Mitch McConnell Threatens To Be “Picky” With Biden Nominees

( Republicans are in a good position to regain control of both the Senate and House following the midterm elections in November. If they do so, GOP leaders are promising to turn the country around by countering many of the things that the Biden administration is working to accomplish.

Mitch McConnell currently serves as the minority leader in the Senate and would likely resume his role as majority leader should the GOP win control of the upper chamber. This week, he vowed that Republicans would be “picky” about confirming nominees for President Joe Biden’s Cabinet should they retake control of the Senate.

During a meeting on Monday at the Rotary Club in Florence, Kentucky, he said:

“We’ll be way more picky over who gets to head various boards and commissions and agencies that are important to how all of you function in our society. If I’m the majority leader, we’ll be really picky on appointees.

“There are 1,200 executive branch appointments that come to us. They’re not all as important as the Supreme Court, but many of them are quite important and [need] to be confirmed by the Senate.

“We’re in the personnel business; the House is not.”

The current Senate that is led by a slight technical Democrat majority is able to easily push through any nominee that Biden puts forward, if they want to. That wouldn’t be the case with a Senate led by Republicans, though.

But, McConnell went a step further in his talks to the Rotary Club. He promised that other Biden administration initiatives would make it nowhere when they arrived in the GOP-led Senate. This includes rather large spending bills that the White House is likely to try to get passed.

As McConnell explained:

“We won’t be doing any spending bills, but if we can find ways to make some progress for the country during a time of divided government, well do it.”

While there’s no definitive opening on the Supreme Court that will come up before Biden’s term in the White House ends in 2024, McConnell said it would be “highly unlikely” that a Senate led by Republicans would approve any nominee that the president would put forward.

The minority leader has already spoken to this in the past, when he said:

“I think in the middle of a presidential election, if you have a Senate of the opposite party of the president, you have to go back to the 1880s to find the last time a vacancy was filled.”

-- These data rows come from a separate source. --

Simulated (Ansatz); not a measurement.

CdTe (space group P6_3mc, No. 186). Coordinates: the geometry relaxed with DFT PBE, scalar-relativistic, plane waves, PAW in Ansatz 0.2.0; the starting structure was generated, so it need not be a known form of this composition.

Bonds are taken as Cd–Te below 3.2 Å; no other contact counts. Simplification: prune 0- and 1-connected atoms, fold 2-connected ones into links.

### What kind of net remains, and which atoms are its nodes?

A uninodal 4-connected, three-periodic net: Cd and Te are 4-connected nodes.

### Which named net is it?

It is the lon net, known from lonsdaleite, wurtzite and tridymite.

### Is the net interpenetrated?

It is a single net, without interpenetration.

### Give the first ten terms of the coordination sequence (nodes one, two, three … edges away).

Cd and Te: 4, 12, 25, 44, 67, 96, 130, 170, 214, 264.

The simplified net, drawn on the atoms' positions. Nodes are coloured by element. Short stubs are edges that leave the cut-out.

This exact scenario happened during former President Barack Obama’s last year in office. McConnell, as Senate majority leader then, refused to even consider Obama’s nominee to fill a vacancy on the court — which was Merrick Garland, who is now the attorney general under Biden.

Instead, the Senate waited until after the 2016 presidential election, and then put forth former President Donald Trump’s first Supreme Court nominee after he entered the White House — Neil Gorsuch.